History and Historiography of Science

Primer: Charles Fourier and the Gravity of the Passions in the Wake of Revolution

Charles Fourier (1772-1837) was the son of successful cloth merchant whose fortune was lost in the Revolution. Fourier himself was almost executed in the Terror. Like Maistre, his philosophy was a response to the failure of the revolutionary project as well as an inquiry into the universality of reason and the problem of the good society. Fourier’s solution to the problem of the ‘good society’ was indeed novel: the ideal state would be brought about by the supremacy of the natural passions. This was an inversion of the traditional order between the regulative capacity of reason and the sublimation of sentiment. Society was to be regulated, in Fourier’s view, not through reason, but through the harmony of natural passion and action.

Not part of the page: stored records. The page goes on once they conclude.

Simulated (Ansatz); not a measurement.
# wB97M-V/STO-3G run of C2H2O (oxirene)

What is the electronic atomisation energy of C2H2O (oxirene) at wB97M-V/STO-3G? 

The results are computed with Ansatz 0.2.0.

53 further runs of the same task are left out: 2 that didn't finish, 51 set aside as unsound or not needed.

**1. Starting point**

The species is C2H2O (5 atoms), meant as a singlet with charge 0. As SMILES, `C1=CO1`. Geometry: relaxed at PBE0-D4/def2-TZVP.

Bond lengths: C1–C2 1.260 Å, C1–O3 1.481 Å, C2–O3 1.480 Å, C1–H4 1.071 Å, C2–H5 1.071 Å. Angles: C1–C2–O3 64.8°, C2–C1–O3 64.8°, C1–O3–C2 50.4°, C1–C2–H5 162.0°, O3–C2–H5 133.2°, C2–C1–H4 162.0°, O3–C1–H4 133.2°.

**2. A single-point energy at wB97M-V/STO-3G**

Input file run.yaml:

In 1808, Fourier published the Theory of the Four Movements and the General Destinies, (Cambridge ed.) which presented his vision of the universal history of humanity, the cosmos, and the prospects for a new order. Fourier presented his study as an inquiry into “the General System of Nature.” Such an inquiry was not only prudent but necessary as true happiness was impossible without a complete understanding of the General System. Fourier believed the first branch of the theory, the material, to be “unveiled” by Newton and Leibniz (3.) Fourier cautioned his reader in the preface , “It should be borne in mind that because the discovery announced is more important than all the scientific work done since the human race began, civilized people should concern themselves with one debate only: whether or not I have really discovered the Theory of the Four Movements.” If the answer was in the affirmative then “all economic and moral theories need to be thrown away” and preparations were to begin for the transition “from social chaos to universal harmony” (4.) Fourier’s universal history had thirty-two stages, all ordained by God, which began in savagery and which led, through the phase of civilization, to the subsequent stage of ‘socialism,’ and finally, Harmony. This highest stage would last for 70,000 years, after which humanity would descend back into the savage state and the world would cease to be.

In much the same way as Newton had discovered the laws of the physical cosmos, so Fourier claimed to have discovered the laws governing society. Fourier’s ideal society was to emerge from the free rein of man’s natural passions. Society had not maintained equilibrium and harmony due to the historical effort to restrain the passions of man. The suppression of the passions was the hallmark of “civilization,” particularly the passions concerning human sexuality. Fourier’s linking of civilization and the repression of sexuality in a sense anticipates Freud.

For Fourier, the passions were those impulses which drove man to action. As Keith Taylor notes in the Political Ideas of Utopian Socialists, “The passions were considered by Fourier to be stimulants of human action and behavior through the natural force of attraction.” True morality was seen as a kind of gravitational pull, in which individuals were compelled to act according to God’s design for the universe (108.) In “civilization” however, man was prevented from acting in harmony with the design of God, due to the artificial morality of extraneous civilization. As importantly, vices and social evils emerged due to the inability of man to act in accordance with his passions.

Fourier was also a staunch critic of the economic structures of modern civilization. Capitalism, by driving down wages, created nothing but misery and want. Constitutionalism and economic liberalism did nothing to aid the people. A new society was necessary but such a society could not be achieved by means of a revolution, as the Terror demonstrated. Much like Rousseau in some of his statements, Fourier preached a return to an uncomplicated natural existence which was to be built anew community by community.

In 1830, Fourier published The New Industrial and Social World in which he advocated the founding of new communities based on the principle of a phalanx. Each phalanx would have between 1700 and 1800 members, with communal meals and housing. In these communities, sexual freedom was to be encouraged, with women given the same rights and privileges as men. Rather than the family, the phalanx would be the object of devotion in these new communities. Fourier, while not believing in the abolition of private property, thought that each individual in the community should be provided with the basic necessities. Each person was also to labor at a craft most suited to their talents. Fourier attracted numerous converts, who established phalanxes in France and America, the most famous of which was Brook Farm in Massachusetts (1841-46).

As Ian Adams and R.W. Dyson note in “Fifty Major Political Thinkers”, “In his day, Fourier was widely regarded as mad,” (119) but his madness did not prevent him from attracting Saint-Simon and Robert Owen as followers. All three thinkers, while violently disagreeing on many things, were united in the conviction that the Revolution and the Terror had destroyed any hope of continuity with the old order. All three abhorred the use of violence as means for establishing a new order. All three, most importantly, believed that in order for a society to be successful there must exist a consonance between the psychology of the individual and the structures of rule and governance.